Linköping University
Department of Mathematics
Lars Eldén

November, 2009                                                     

 

Matrix Methods in Data Mining and Pattern Recognition

Computer Assignment

Text mining and information retrieval




ASSIGNMENT

Perform textmining experiments on the Medline collection using LSI and clustering. It is assumed that Matlab toolbox TMG is available.

SPECIFIC TASKS

  1. Copy the data and code files from the URL given below. Start MATLAB, and write help tmg in MATLAB to see the parser syntax. The HELP information is also available at HELP-TMG.

  2. Prepare a term-document matrix and queries for the Medline data base using  TMG. Experiment with stemming and removal of stop  words to see that the matrix dimensions vary. In your experiments below always use stemming and removal of stop words.  Make experiments with the options min_local_freq and min_global_freq and see how the dimensions of the matrix vary. Explain the variations and why it is reasonable to use the values 1 and 2 (for instance) for the two variables, respectively. Also test a couple of the weighting schemes together with the vector space model.
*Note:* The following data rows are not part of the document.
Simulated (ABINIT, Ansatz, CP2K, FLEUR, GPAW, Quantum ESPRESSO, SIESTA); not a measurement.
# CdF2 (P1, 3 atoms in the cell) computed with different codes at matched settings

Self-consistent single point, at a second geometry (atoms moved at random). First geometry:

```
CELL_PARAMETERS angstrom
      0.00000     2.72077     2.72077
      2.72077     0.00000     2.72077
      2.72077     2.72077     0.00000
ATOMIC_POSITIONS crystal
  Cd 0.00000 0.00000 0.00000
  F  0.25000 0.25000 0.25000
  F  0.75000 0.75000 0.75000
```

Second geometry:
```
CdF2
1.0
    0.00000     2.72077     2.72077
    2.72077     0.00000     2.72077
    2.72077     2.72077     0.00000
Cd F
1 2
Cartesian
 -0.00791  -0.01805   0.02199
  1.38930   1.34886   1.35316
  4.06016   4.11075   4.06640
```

    There is also a script stem available that does stemming. Unix/Linux syntax: ./stem file > file.stemmed'. If you are interested, compare its results with the built-in stemming algorithm. What about the stop list, should it also be stemmed?

  3. In your first experiments with the vector space model use only one query and compute precision and recall for a suitable sequence of values of the tolerance for distance. Plot a recall/precision diagram. When that works fine, compute and illustrate the average recall/precision over the 30 queries using  the full vector space model.  Use the Matlab function aver that is also available at the URL below.

  4. Compute the sparse singular value decomposition  of the term document matrix using svds in Matlab, and check the average recall/precision of the reduced rank models for a few ranks. Choose ranks e.g. from 100 and smaller (Note that you only need to compute the SVD once). For one of the ranks, e.g. 100, run the same experiment with the addition that you normalize the columns of the matrix before the SVD is computed.    

  5. Code the k-means algorithm and cluster the documents using k between 50 and 100. Check what are the dominant words in a few clusters. Orthonormalize the centroids and compute the coordinates of all documents in this basis. Perform query matching and compute the average recall/precision.          

DATA

Codes and data are available here:
aver.m
med.rel
stem
common_words
MED.Q.and.A
modrec.m/
The data are given in the file MED.Q.and.A. The 30  first columns in the term-document matrix are the queries, the remaning 1033 are the documents. The "correct results" of the queries are given in  MED.REL.

TMG can be obtained via the TMG project web page.